I was exploring IPFS-DHT implementation using the go-libp2p and go-libp2p-kad-dht libraries. As per the documentation (dht - GoDoc), GetClosestPeers is a kademlia Node lookup operation which gives K(=20) closest peers to the key (https://docs.ipfs.io/concepts/dht/#lookup-algorithm), and to measure the closeness, it takes XOR of hash(peerID) and hash(key).
I fed keys from “0” to “1000” to the GetClosestPeers API in a network of 50 peers, and observed that the K(=20) closest peers were not coming out to be uniformly distributed from the network, but is skewed [A]. I was expecting it to be nearly uniformly distributed on average. To verify my understanding, I tried manually taking XOR of hash of some dummy peers’ IDs and hash of keys ranging from “0” to “1000” to take out K(=20) closest peers for each key, and observed a similar skewness [B].

Below is the result for my experiments: [A]: Distribution of peers after running GetClosestPeers() on kad-dht for 1000 keys in a network of 50 peers.
[How to infer] The result is pair of {NodeID, percentage occurrences of this node out of 1000 KClosestPeer calls}
Total peers involved in this experiment 49
(Mentioned top 2 and bottom 2)
QmWJKJMGaw2474QQizyERjspkTjd8amtUMgpjBdx6bbtkc , 47.4 %
QmXcpUgJ1mNfQ9SJkiLNGMsBHzXdwFAYbPaAxnEPYz2WeA , 47.1 %
…
…
…
QmWATi2voJbFW2QhJ1cjVgBCezEif5sTJVuk9oLJi8m2sU , 26.499998 %
QmTALJQqCS6nLMDyWREdBzUYMnKSHnS38imG9dAfeeLJfo , 25.9 %

Mean : 40.81632618
Median: 42.899998
SD : 6.502569226
Min : 25.9 %
Max : 47.4 %
Ideally I expect each node to appear in ~40.8% of the GetClosestPeers() calls considering the network size of 50 Peers

[B]: Distribution of peer IDs after manually taking XOR of hash of 1000 keys with hash of 50 peer IDs.
[How to infer] Result is pair {NodeID, percentage occurrences of this node among K closest peers}
Mean : 40.0%
Median: 43.4%
SD : 10.412012293500234%
Min : 14.2 %
Max : 50.2 %
I wanted to know if this behaviour is expected, or is there something wrong in my understanding of how GetClosestPeers node lookup works

Your assumption on the distribution of randomly chosen numbers is incorrect. The numbers you are seeing appear to be as expected.

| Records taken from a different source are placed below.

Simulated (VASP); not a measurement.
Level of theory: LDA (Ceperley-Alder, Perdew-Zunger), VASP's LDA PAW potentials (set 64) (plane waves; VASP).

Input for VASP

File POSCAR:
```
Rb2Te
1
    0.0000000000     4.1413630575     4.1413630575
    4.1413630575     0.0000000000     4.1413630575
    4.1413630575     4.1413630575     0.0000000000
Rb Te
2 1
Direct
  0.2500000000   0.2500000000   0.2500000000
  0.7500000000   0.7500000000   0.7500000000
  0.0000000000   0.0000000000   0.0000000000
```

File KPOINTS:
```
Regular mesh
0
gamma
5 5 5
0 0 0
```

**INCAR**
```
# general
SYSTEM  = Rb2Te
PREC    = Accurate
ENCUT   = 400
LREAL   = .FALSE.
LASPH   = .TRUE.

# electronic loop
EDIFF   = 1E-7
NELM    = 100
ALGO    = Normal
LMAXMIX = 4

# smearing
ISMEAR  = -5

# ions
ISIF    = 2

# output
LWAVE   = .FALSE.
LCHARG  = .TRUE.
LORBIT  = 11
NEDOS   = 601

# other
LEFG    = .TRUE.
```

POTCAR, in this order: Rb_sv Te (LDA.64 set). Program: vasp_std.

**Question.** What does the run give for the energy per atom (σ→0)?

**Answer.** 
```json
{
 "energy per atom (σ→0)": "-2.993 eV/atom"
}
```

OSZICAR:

You never define what you mean by “nearly uniformly distributed on average”.

I think the following experiment will help you understand why your expectation is wrong:

Take 1000 balls and 50 bins. Throw each ball into a random bin. Then observe the resulting distribution. You will see that it is not even. This is called a Poisson process and contrary to intuition, it does not produce an even distribution.

By nearly uniform, I meant I expect each node to appear in [mean±error] of the GetClosestPeers() calls.

As a comparison with your thought experiment, 1000 balls correspond to 1000 keys, and 50 bins correspond to 50 peers(or the peerIDs). But we are not randomly throwing each key into some peer. We are choosing peers as per a distance function defined using XOR of hashed keys and peerIDs, as per the lookup-algorithm of Kademlia DHT. This is true for both [B], and [A] if my understanding of the algorithm is correct.

By nearly uniform, I meant I expect each node to appear in [mean±error] of the GetClosestPeers() calls.

FYI, this means you allow no samples outside of a standard deviation. This is not what we expect, because
this requirement is unreasonably strong. In fact, there are theorems that show that no random sampling algorithms with
independent choices (keys and peer ids are independently random) can attain this property.

As a comparison with your thought experiment, 1000 balls correspond to 1000 keys, and 50 bins correspond to 50 peers(or the peerIDs). But we are not randomly throwing each key into some peer. We are choosing peers as per a distance function defined using XOR of hashed keys and peerIDs, as per the lookup-algorithm of Kademlia DHT. This is true for both [B], and [A] if my understanding of the algorithm is correct.

There is an equivalence between the simple experiment I proposed and the more-complex looking algorithm of assigning keys to closest peers.
However, the equivalence is not obvious and does not fit in an email (as it requires quite some mathematical machinery to explain).

I simply wanted to show you that what you expect is not true for basic random number distribution (and it is even less true for the XOR-proximity bucketing).
But you have another way of convincing yourself that your expectation is unreasonable: Why don’t you simulate the actual algorithm itself in a short script.

Pick 50 random numbers (ids).

Pick 1000 random numbers (keys) and assign each to the XOR-closest id.

Check if the resulting distribution meets the condition (above) you expect.

This should convince you that your expectation is unreasonable, without having to understand the complex mathematics of why.